KEY POINTS:
Auckland City Council's call for public submissions on whether it should sell its $500 million-plus share of Auckland Airport points to only modest financial returns from keeping it.
But the council is telling ratepayers nothing about several approaches from would-be investors, except that it has yet to receive a firm proposal.
Prominent in material issued by the council late on Friday in a request for submissions by August 17 is an assertion that an annual dividend of $11.5 million until 2016 from the airport would amount to an after-tax return to the city of just 2.3 per cent of the value of its shares.
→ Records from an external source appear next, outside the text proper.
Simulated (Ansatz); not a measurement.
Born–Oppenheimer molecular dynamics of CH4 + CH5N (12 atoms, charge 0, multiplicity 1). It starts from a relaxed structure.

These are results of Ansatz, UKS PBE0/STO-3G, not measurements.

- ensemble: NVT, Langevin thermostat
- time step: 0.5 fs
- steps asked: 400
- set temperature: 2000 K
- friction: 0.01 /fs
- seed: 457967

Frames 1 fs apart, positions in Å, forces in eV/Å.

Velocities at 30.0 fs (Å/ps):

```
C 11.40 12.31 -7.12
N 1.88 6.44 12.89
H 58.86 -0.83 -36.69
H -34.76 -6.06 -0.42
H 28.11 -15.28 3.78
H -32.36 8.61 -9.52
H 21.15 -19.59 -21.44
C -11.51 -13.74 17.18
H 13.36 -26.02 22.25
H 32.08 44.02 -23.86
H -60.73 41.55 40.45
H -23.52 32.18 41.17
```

"This is significantly below council's projected borrowing costs of between 7 and 8 per cent," ratepayers are told in background to a proposal to amend the city's 10-year budget to allow for a sell-down or some other financial arrangement.
Other possible arrangements offered for public comment include joining a consortium to take over the airport, in which case the council says it could still either maintain its 12.75 per cent shareholding or reduce or even increase that stake.
An introduction to the consultation material calls the airport an integral part of the regional and national transport system and economy and says there has been considerable interest from investors and others in a potential to achieve significant benefits by improving the efficiency of its financing structure.
"Since the council's current shareholding allows us to block any full takeover attempt, several parties have recently approached us to talk about our stake in the airport," it says.
Finance committee chairman Vern Walsh said the council had not yet received any firm proposals or made any decisions, but needed "to be able to respond quickly to opportunities if doing so is in the best long-term interests of residents and ratepayers".
Interest in the airport has driven up its share price to $3.30c from the $3.18c reached on June 28, on which the council based its calculations.
The value of its holding has risen from $495 million to $514 million, making the $11.5 million annual return assumed in the 10-year budget even less in proportional terms.
But Herald business commentator Brian Gaynor does not believe the public is hearing the full story about the value of such a strategic and bankable asset.
"What's missing in a big way is the ability for the [airport] company to make substantial capital repayments," he said last night.
Neither does the consultation material refer to big surges in the value of the city's remaining stake, since the previous council sold half its original airport holding for $190.8 million in 2002.
Mr Gaynor said that although he believed the present value was "in the ballpark" of a fair price, with less potential for more rises on such a scale, the city would still be crazy on both financial and strategic grounds to sell its holding in the main gateway to New Zealand.
But he acknowledged there may be benefit to the city from backing some new ownership structure which meant it could keep a substantial stake in the airport while extracting cash from it.
Mr Walsh said the council's City Vision political majority - of which he is co-leader - remained opposed to selling the city's shares but he defended the way the consultation material was presented.
He said the statement about the proportional value of the dividend was factual, and it was difficult to make predictions about the future worth of shares.
But councillor Cathy Casey believed the public would find the material hard to comprehend, and she feared the way it was set out would draw responses increasing pressure on the council to sell the shares to pay for politically worrying cost overruns elsewhere.